Is there a function that counts the number of observations within unique groups and not the number of distinct groups as n_distinct()
does?
I'm summarising data with dplyr
and group_by()
, and I'm trying to calculate means of numbers of observations per a different grouping variable.

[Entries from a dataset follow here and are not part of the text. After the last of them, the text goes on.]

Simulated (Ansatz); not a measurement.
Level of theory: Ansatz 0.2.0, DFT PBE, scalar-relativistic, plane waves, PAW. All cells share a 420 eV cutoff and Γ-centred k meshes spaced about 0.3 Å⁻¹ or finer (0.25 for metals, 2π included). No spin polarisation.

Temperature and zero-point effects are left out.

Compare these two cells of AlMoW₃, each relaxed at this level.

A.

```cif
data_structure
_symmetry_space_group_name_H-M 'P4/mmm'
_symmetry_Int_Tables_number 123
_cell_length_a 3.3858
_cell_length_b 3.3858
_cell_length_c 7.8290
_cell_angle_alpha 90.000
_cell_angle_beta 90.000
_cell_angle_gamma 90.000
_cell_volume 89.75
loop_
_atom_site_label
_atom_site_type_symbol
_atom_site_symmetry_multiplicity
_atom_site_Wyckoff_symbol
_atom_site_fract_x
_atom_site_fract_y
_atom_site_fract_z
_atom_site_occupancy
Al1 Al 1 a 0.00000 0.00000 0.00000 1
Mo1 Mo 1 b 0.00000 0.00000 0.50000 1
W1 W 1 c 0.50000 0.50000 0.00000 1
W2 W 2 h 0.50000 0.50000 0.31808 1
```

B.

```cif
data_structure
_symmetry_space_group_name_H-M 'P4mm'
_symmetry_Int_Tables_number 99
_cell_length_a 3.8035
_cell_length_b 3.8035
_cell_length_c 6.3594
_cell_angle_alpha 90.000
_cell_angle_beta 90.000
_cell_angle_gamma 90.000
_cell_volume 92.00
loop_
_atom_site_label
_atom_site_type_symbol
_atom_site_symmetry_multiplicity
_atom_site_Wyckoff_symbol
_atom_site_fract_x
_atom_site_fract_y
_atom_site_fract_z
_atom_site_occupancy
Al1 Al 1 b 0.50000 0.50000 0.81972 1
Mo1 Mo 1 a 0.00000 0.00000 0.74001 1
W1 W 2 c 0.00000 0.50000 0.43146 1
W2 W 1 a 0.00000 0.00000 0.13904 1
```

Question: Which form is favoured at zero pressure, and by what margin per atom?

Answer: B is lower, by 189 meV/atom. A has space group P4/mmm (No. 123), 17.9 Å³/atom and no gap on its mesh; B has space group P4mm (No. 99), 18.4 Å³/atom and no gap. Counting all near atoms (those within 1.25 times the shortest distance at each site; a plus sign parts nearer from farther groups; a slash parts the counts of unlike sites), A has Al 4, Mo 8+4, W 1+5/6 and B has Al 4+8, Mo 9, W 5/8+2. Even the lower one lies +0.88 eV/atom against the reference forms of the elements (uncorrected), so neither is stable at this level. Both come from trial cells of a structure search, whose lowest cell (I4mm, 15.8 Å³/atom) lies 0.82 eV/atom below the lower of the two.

df<-data.frame(id=c('A', 'A', 'A', 'B', 'B', 'C','C','C'),
id.2=c('1', '2', '2', '1','1','1','2','2'),
v=c(sample(1:10, 8)))
df%>%
group_by(id.2)%>%
summarise(n.mean=mean(n_distinct(id)),
v.mean=mean(v))
# A tibble: 2 × 3
id.2 n.mean v.mean
<chr> <dbl> <dbl>
1 1 3 5
2 2 2 4.5
What I instead need:
id.2 n.mean v.mean
1 1 5
2 2 4.5
because for
id.2==1 n.mean is the mean of 1 observation for A, 2 for B, 1 observation for C,
> mean(1,2,1)
[1] 1
id.2==2 n.mean is the mean of 2 observations for A, 0 for B, 2 for C,
mean(2,0,2)
[1] 2
I tried grouping by group_by(id, id.2)
first to count the observations and then pass those counts on when grouping by only id.2 in a subsequent step, but that didn't work (though I probably just don't know how to implement this with dplyr as I'm not very experienced with tidyverse solutions)
CodePudding user response:
You are not using mean
correctly. mean(1, 2, 1)
ignores all but the first argument and therefore will return 1 no matter what other numbers are in the second and third positions. For id.2 == 1
, you'd want mean(c(1, 2, 1))
, which returns 1.333.
We can use table
to quickly calculate the frequencies of id
within each grouping of id.2
, and then take the mean of those. We can compute v.mean
in the same step.
library(tidyverse)
df %>%
group_by(id.2) %>%
summarize(
n.mean = mean(table(id)),
v.mean = mean(v)
)
id.2 n.mean v.mean
<chr> <dbl> <dbl>
1 1 1.33 4.25
2 2 2 6
Your example notes that id.2 == 2
does not have any values for id == B
. It is not clear whether your desired solution counts this as a zero-length category, or simply ignores it. The solution above ignores it. The following includes it as a zero-length category by first complete
-ing the input data (note new row #7, which has NA data):
df_complete <- complete(df, id.2, id)
id.2 id v
<chr> <chr> <int>
1 1 A 9
2 1 B 1
3 1 B 2
4 1 C 5
5 2 A 4
6 2 A 7
7 2 B NA
8 2 C 3
9 2 C 10
We can convert id
to factor data, which will force table
to preserve its unique levels even in groupings of zero length:
df_complete %>%
group_by(id.2) %>%
mutate(id = factor(id)) %>%
filter(!is.na(v)) %>%
summarize(
n.mean = mean(table(id)),
v.mean = mean(v, na.rm = T)
)
id.2 n.mean v.mean
<chr> <dbl> <dbl>
1 1 1.33 4.25
2 2 1.33 6
Or an alternate recipe that does not rely on table
:
df_complete %>%
group_by(id.2, id) %>%
summarize(
n_rows = sum(!is.na(v)),
id_mean = mean(v)
) %>%
group_by(id.2) %>%
summarize(
n.mean = mean(n_rows),
v.mean = weighted.mean(id_mean, n_rows, na.rm = T)
)
id.2 n.mean v.mean
<chr> <dbl> <dbl>
1 1 1.33 4.25
2 2 1.33 6
Note that when providing randomized example data, you should use set.seed
to control the randomization and ensure reproducibility. Here is what I used:
set.seed(0)
df<-data.frame(id=c('A', 'A', 'A', 'B', 'B', 'C','C','C'),
id.2=c('1', '2', '2', '1','1','1','2','2'),
v=c(sample(1:10, 8)))